May 4, 2017
“There was always the rumour that Aphex had found some sublime electronic monster LP in there. But I never saw him.”
On Friday 27th of January I sent out a simple tweet to my followers:
Harold Moores, Soho’s old, esoteric classical record shop has just closed for good. I could say “Come Bach” but it’s no laughing matter.
That morning I’d had a text from Andy, the man in charge of the jazz basement at said vinyl emporium. He’d given me the lowdown – the owner had shut the shop for good the night before, the remaining stock was heading up North to a warehouse where it would be sold on line.
End of an era. Another Soho record shop shut. No laughing matter.
I’d first come across Harold Moore’s shop in 1990, when I’d moved to London, was working in Bloomsbury and was spending my lunchtimes and evenings in Soho digging for records. These were fascinating important times for records…they were out of fashion, but a hardcore bunch of collectors and pioneering explorers were after music that was not in the standard record collector canon of prog, psych, Beatles and folk. Reckless Records had cheapish weekly shipments of funk, soul, jazz and oddness from the USA. Mr. Bongo had just opened and was bringing Latin and Brazilian madness to the table. Soul Jazz had set up selling what you’d expect, there was Dean Street (soundtracks), Ray’s (Jazz), Jam (Sun Ra to Moondog), Daddy Cool (reggae), Cheapo Cheapo (the lucky dip), the Exchange, On The Beat, occasional pop ups and a vibe of excitement as collectors rubbed shoulders and crashed together scenes.

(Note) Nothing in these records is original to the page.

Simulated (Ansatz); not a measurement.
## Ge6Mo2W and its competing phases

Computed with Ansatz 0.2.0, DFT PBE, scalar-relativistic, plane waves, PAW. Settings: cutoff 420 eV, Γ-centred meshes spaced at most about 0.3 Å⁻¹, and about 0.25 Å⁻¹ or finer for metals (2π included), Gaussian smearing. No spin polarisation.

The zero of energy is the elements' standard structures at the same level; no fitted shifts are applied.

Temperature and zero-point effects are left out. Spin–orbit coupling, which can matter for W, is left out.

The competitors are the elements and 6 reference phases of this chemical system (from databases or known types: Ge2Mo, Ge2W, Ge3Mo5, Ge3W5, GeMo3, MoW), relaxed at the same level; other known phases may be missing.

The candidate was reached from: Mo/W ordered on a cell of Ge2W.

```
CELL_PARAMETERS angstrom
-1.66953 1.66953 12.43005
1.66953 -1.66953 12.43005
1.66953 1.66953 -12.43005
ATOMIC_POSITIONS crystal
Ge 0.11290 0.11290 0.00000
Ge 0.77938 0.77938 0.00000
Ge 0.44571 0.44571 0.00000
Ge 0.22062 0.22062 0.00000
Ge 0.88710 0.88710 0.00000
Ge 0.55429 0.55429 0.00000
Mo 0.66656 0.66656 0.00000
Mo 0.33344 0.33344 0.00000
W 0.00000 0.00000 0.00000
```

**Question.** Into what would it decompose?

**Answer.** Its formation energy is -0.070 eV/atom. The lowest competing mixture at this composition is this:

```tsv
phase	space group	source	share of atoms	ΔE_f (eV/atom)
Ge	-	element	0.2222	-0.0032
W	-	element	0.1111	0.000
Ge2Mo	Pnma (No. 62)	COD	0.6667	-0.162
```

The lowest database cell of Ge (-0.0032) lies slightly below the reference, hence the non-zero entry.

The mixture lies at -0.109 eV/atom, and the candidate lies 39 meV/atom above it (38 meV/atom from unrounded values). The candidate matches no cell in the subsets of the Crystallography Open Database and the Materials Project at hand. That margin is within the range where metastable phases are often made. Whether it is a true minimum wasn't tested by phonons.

In the middle of it all was Harold Moores, a stuffy classical music shop on Great Marlborough Street with a large vinyl basement full of mythical wideband recordings hitting £300, £400, £1000+. The staff were eccentric, loud, old school and academic when it came to their chosen classical field. The ground floor had a scattering of classical LP in amongst the CDs, but the basement was choc-full of wax, and difficult to understand unless you knew your Repertoire from your Chamber.
But in amongst the bins of classical music there was some modern heat: dig about in the over filled shelves and on the random as yet unfiled boxes on the floor and avant-garde oddities could be plucked out. Or some free jazz, or exotic show recording. My first brush with Stockhausen was thanks to Moores, my first skirmishes with electronic Satie, Terry Riley and Gavin Bryars were all thanks to Harold Moores. There was always the rumour that Aphex had found some sublime electronic monster LP in there. But I never saw him in there.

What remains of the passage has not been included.